North Notes
October 25, 2021
Nov. 1: Noon lunch at Bark – Chris Cargill – Washington Policy Center
Nov. 8: Noon lunch at Bark – Fellowship – Colin Prestesater will be inducted
Nov. 9: November Potlucks:  two homes:  Hayward’s and Perry’s:  due to seating limits 3 couples may attend each one – watch for signup emails!
Nov.15: Noon lunch at Bark – Holmes Christmas wish list tag pickup
Happy Buck$: 
Steve Boharski’s  lake place is his new purchase moving across Priest Lake.  When they loaded their boat with their furnishings, a rocker ended up on top and a neighbor told him that it reminded him of Jed Clampett!  That was a fun story since Dave Hayward had just completed a Sargent at Arms with Beverly Hillbillies trivia and we had just sung the Ballad of Jed Clampett.
Lenore Romney said she was grateful that her Mom was not seriously injured in a recent car accident and that her sister was close by to help out her Mom.
Dave Hayward was happy that they had had a safe journey recently when he and Robin drove  3,113 miles on a 3-week trip to Arizona.   He said the freeways going and coming were something else.

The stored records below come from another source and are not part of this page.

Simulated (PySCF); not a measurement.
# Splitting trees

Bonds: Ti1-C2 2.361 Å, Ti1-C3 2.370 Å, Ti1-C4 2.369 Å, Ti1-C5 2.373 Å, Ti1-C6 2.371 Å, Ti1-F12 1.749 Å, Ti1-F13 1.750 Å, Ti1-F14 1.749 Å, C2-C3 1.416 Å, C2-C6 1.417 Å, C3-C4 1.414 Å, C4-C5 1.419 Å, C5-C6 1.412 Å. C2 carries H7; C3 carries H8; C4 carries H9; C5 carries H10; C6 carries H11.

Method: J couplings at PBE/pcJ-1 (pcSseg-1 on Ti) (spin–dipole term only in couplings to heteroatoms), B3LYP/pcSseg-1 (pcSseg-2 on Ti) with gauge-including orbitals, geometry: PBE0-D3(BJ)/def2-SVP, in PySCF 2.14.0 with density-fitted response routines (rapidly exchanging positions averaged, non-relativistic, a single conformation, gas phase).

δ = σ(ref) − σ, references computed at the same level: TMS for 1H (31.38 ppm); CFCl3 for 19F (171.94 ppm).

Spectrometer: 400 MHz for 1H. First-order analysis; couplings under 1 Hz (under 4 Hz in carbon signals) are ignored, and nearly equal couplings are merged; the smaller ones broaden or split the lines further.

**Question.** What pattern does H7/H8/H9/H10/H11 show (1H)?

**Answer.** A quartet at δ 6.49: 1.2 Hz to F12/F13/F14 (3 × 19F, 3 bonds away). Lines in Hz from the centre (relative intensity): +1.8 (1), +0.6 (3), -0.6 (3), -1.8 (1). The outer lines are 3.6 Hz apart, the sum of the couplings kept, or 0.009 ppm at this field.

Potluck: Thirteen members/spouses gathered on Oct. 19 at Ron & Edie Schurra’s home.  Here are some pictures of the happy event!  Attending were Robin and Dave Hayward, Chuck and JoAnne Rehberg, Melinda Keberle, Ron and Edie Schurra, Steve and Bernie Perry, John and Catherine Mailiard.
            Bob Romney shared that both of his parents, now 95, are still living in their own home and with their wits about them.  He said they were doing very well!!
            His father is a retired anthropologist and while he was seeking his degrees from Stanford and Harvard, the family moved back and forth between the west and east coasts a lot.
            When they were in California Bob decided to try out for the track team, specifically the 440 and the pole vault.  He said the 440 was tough and he fainted at the end of the race so it was decided that pole vaulting was for him.  He was able to successfully reach the height of 11 feet 6 inches, but that height wouldn’t win him a medal in Southern California. 
            Then they moved again and this time in Massachusetts Bob again joined the track team for the pole vault event.  When he told them that he could vault 11 feet 6 inches, they were astounded as the school record was only 11 feet…he became the star of the show.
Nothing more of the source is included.